The Dude wrote:Most importantly, you have conspicuously declined to provide even a single example of where a novelization was correct and the corresponding script was not, in response to one example of the reverse and an example of the novelization being overridden by the EU.
And now that I can give page numbers, on to this one.

TPM, Sidious and Maul talking.

P143 HB novellisation "Darth Sidious stood high on a balcony overlooking Coruscant...disinterested in his apprentice Darth Maul who waited to one side"

film: shows same, where it is clear the both Sidious and Maul are there in person


script(p55 pb illustrated screenplay): ends the scene with "The hologram of Darth Maul fades off"


Clearly, the initial idea was for them to be holograms, but someone changed it for whatever reason. This change made its way into the novellisation, but not the script.

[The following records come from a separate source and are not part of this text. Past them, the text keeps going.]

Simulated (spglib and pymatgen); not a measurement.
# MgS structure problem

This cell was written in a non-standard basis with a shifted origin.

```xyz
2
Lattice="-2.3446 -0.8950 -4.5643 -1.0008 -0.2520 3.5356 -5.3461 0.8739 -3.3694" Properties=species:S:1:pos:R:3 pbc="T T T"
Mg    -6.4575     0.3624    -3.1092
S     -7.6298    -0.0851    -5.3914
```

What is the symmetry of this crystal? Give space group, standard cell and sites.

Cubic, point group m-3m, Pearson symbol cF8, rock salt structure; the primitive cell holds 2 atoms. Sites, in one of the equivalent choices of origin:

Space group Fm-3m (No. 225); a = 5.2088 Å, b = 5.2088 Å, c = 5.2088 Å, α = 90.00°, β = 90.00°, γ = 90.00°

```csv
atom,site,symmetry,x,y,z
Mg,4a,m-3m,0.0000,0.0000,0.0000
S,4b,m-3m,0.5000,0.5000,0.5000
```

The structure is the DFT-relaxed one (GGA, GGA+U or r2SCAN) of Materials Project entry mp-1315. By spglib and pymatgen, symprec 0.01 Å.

I'm not sure where you're getting the idea Hobbie died in ESB from. There is nothing preventing Hobbie jumping from his skimmer before it hits, or even surviving the crash. Hobbie thinks he is dying before the crash - but that is never confirmed (and also note how hypocritical that is - the script overides the novellisation because it's higher level canon, yet the novellisation doesn't overide lower level canon?)

The copy of the ESB script I have (BTM CD-ROM, disk 2, scene ESB-43) also described Yoda as "a strange bluish creature, not more than two feet tall" - it is no more accurate than the novellisation in that regard.

Here's another one for you - in the script for ESB luke takes a landmine from around his neck and tosses it into the walker. In the novellisation, we don't know where Luke gets the mine from. In the film, he takes it from his belt. Which is closest to the truth?

But anyway, we can spend all week with example and counter example, the point was and is neither is inherently closer to the truth than the other.

We have a simple choice - either there officially is a hierarchy, or there is not.

now that I've disproven your notion that the published script must be closer to the true story (based entirely on assumption and a misunderstanding of how the novellisation is developed), all that remains to support your case is an appeal to authority - a description that you yourself admitted in unofficial. unofficial statements do not make official policy.

I see you continue to attempt to draw attention away from your lack of actual response by accusing me of commiting burden of proof/argument from ignorance fallacies (even though I've given specific reasons why that is not the case), and golden mean (even though that is clearly not true - there are only two choices, hierarchy or no. there is no inbetween that either of us can choose).

You have not dealt with a single point raised
You have not answered a single request for you to provide evidence supporting your claim
You have failed to explain why it is preferable to make canon and high EU blatantly wrong (whilst simultaneously needlessly contradicting canon with EU in your attempts to prove a canon hierarchy exists)

I thought you were willing to have a rational discussion on this subject, but you are clearly blinded to reason.

Let me know when you decide to stop doing the net equivalent of wearing the "lalala industries I'm not listening hat" and admit the published screenplays are not more authoritative than the published novellisations.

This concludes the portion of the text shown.